The numbers aren't quite *that* bad, because there are not, in fact, 247 million adults available to work. My guess is that the vast majority of people above age 65, for example, have no interest in working. The rough breakdown from the 2010 census was 205 million people between ages 15-64 years (what they called "working age"). And figure that a fair number of the 15-21 year olds and 61-64 year olds aren't working either due to being in school or early retirement, which is 10 years worth of that 60 year range, and figure that we have basically 171 million Americans who should be in the workforce, if in fact there were jobs for them. (Digging into the census numbers deeper, that seems roughly correct). And we have roughly 143 million Americans employed. Which means the real unemployment rate is basically around 16%. If you add in the 5% or so of employed workers who are employed part time but not by choice and count them as unemployed, subtract roughly 7 million workers and... hmm, that makes real unemployment at around 20%. Hmm. Not good. But not the horrific Depression-scale number of 40%+ that McClatchy computed either.
I have absolutely no idea where McClatchy got their bogus number of 257 million Americans available for work, but it doesn't match the Census figures. Just sayin'. The situation is bad, and they're correct to call it bad -- 20% real unemployment is tragedy both because of the lost wealth that this waste of resources represents for the nation, and the personal hardships endured by that 20% -- but the fact that their math is about as good as Paul Ryan's sorta spoils the equation, so to speak.

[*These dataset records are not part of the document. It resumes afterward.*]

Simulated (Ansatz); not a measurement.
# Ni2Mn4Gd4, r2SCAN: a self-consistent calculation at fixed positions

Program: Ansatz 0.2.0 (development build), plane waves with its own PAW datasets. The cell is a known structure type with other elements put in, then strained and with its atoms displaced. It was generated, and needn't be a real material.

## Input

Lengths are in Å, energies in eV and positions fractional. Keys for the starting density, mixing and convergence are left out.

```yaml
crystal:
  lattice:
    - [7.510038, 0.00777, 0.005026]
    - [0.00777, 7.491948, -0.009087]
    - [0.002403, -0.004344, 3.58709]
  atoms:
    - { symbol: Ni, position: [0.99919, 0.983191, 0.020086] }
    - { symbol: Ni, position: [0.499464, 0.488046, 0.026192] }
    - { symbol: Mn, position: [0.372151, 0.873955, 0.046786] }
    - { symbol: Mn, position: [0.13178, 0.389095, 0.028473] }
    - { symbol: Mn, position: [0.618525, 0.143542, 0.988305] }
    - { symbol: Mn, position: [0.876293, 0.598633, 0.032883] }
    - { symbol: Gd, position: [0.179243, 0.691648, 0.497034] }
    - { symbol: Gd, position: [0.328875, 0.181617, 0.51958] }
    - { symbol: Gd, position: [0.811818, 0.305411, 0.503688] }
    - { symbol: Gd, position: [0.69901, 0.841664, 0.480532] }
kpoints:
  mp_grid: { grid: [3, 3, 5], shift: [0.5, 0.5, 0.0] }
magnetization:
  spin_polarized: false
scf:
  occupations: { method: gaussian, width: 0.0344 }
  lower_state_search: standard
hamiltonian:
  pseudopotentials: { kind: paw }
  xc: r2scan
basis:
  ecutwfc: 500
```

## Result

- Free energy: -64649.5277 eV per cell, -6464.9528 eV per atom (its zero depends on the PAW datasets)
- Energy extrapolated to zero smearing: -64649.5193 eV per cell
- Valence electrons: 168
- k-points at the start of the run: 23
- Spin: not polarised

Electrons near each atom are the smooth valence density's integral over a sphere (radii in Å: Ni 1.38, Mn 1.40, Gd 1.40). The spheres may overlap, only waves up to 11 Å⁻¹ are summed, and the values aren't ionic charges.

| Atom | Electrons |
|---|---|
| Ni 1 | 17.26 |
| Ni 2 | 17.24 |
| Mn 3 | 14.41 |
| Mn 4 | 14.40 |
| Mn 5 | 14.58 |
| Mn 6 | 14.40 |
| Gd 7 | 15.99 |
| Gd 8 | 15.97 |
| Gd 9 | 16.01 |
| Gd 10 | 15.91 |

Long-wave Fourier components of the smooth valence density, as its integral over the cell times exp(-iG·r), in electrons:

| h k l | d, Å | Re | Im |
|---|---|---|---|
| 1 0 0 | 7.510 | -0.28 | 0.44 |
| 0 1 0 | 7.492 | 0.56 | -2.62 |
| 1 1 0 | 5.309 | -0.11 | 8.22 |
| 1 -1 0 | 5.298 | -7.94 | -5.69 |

- Badtux the Number-crunchin' Penguin
Still, how many of those "early retired" people retired because they had no prospect of meaningful work? How many students are in school because they are delaying entering (or reentering) the job market?
I suspect that the overall unemployment rate is above 20%. If even half of those people found decent jobs, that's probably get us most of the way to having a budget surplus.